So here we are, caught between the desire to buy clothes and the desire to help the environment. Fortunately for us, there is a solution that satisfies both ends of this problem. Thrift shopping. Just like Macklemore and Ryan Lewis suggested.
Shopping-second hand creates what is called a circular economy and reduces your carbon footprint. Not only does it prevent the need to contribute to fast fashion and carbon emissions, but it also reduces the number of perfectly good clothes sent to landfills every day.
Thrifting doesn’t always come easy though. The best styles are mixed in with dusty and outdated looks. Becoming an expert takes some practice, so we’ve come up with some tips to help you thrift like a pro.
Preparing For Your Thrift
Check out your closet – The best way to shop is to know what you need before you go. Buying clothes that you don’t need results in them not being worn and taking up space in your closet. Prevent overflowing your wardrobe by making a mental list of what you need.
via: Instagram @fashiontakesaction
See what you can donate yourself – Not only does this clear some space for your new clothes and prevent your clothes from going to a landfill, but some second-hand stores offer coupons for their stores when you donate. Most Value Village locations offer 20% off your next purchase when you donate, so donating before you shop is a win-win.
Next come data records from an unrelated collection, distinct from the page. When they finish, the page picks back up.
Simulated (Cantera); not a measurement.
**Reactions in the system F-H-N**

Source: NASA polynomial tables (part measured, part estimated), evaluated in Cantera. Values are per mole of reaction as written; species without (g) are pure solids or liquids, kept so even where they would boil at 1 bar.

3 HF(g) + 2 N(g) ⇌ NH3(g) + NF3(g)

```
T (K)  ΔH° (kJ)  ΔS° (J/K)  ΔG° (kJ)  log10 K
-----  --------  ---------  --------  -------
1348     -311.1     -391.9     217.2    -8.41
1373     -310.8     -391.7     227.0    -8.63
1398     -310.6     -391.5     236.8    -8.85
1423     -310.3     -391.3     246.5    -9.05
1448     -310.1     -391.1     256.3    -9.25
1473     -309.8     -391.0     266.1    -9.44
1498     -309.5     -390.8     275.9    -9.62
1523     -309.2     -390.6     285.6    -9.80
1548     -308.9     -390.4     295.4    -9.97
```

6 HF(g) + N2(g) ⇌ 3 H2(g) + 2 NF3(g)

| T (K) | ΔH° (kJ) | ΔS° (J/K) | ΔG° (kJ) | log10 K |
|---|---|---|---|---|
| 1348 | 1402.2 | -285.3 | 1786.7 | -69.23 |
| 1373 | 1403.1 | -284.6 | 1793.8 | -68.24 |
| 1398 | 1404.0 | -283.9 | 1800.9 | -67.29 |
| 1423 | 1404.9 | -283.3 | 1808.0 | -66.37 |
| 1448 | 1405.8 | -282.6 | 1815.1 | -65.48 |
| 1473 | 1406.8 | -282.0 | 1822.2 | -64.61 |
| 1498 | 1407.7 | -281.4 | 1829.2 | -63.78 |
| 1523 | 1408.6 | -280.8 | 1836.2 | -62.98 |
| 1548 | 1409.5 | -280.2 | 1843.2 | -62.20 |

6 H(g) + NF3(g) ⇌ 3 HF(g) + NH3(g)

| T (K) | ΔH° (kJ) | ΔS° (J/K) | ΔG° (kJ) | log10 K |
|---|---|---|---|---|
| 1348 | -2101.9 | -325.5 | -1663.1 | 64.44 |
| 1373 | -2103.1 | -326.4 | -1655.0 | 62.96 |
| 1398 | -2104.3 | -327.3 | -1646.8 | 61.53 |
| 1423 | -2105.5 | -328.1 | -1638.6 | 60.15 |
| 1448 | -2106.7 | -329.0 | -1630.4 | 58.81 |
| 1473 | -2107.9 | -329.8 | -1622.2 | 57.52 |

Decide where to shop – Little thrift shops have options just as good as the bigger chain stores, so check out a map to see what’s around. It’s also a good idea to see if any stores have promotions to ensure you get the best deals. Online thrifting is also an option. Facebook marketplace is a good place to look for gently-used clothes being sold nearby, or online stores like Poshmark or thredUP can be used to buy and sell apparel as well.
via: Instagram @erintheinsomniac
At The Store
Certain sections in second-hand stores are just better than others for finding quality clothing, and while you may head straight over to your favourite go-to sections, you should always expand your search to include areas you might not normally wander into.
via: Instagram @lionwitch__wardrobe. Fully thrifted outfit.
Men’s section – The men’s section is a must. If looking for plain tee-shirts or graphic tees, this section often has a lot to offer. Extra-large tees can be worn as a tee-shirt dress if that’s your style. The sweater rack can help you score some great plain hoodies or street-wear style sweaters, and if you’re lucky you might spot a few cute vintage vests as well.
All sizes – While you may feel inclined to only search for clothes within your size, trying to look for larger items can also lead to a great find. Sizes are not all equal, and being a 12 in one pair of pant could be the same as being an 8 in another. Oversized shirts are also in-style, so looking in the larger sections could lead to some on-trend finds.
via: Instagram @simplymarynoelle.Fully thrifted outfit.
Pajama section – If you need shirts specifically, the pajama section may have exactly what you’re looking for. This area often houses satin tank tops or slip dresses that you can totally wear during the day. Or check out the pajama section for cute matching PJ sets to wear at night.
Accessories – You can’t forget about accessories. The shoe, belt, and bag section all house treasures you don’t want to miss out on. Here you’ll find chunky shoes, great heels, brand-name bags, and classic belts for a fraction of the price.
via: Instagram @thrifting_bitch. Fully thrifted outfit.
Quality check – Mixed in with the great thrifted finds are low quality and over-worn clothes. Before you add something to your cart, be sure to check the entire article of clothing for rips, stains, or general low quality signs. These indicate that you would not get much use out of these clothes. If you think you can fix it, consider still buying the clothing, but large stains or pilling are harder to fix. You are better off buying clothes that still have many years left in them.
via: Instagram @thredup. Fully thrifted outfit.
Be realistic – Before you buy something, also try to think about if it fits in with your other clothes. Don’t buy something if it can’t be styled with anything else you own: you’ll likely never wear it. These finds are better left in the store for someone else to buy so that the clothing isn’t wasted.
Get creative – Sometimes the clothes in the store have potential to be something better. Cropping shirts, ripping jeans or pants into shorts are all basic ways that a pair of scissors can take something you buy to the next level. Tie-dying is an option that is fun to do and results in a unique piece of clothing that you create. If you own a sewing machine, taking-in clothes that may be too big is another way to have a hand in creating your own clothes.
via: Instagram @gothruvintage. Fully thrifted outfits.
Second-hand shopping has a lot of potential. Not only does thrifting reduce your carbon footprint, but also reduces the strain on your wallet when finding new clothes. Vintage styles are in, and there is no place better to find real vintage items than in a thrift store. Thrift stores also house hundreds of other styles, so there will always be something for you when you look.
Thrifting: help your closet, help your wallet, and help the planet.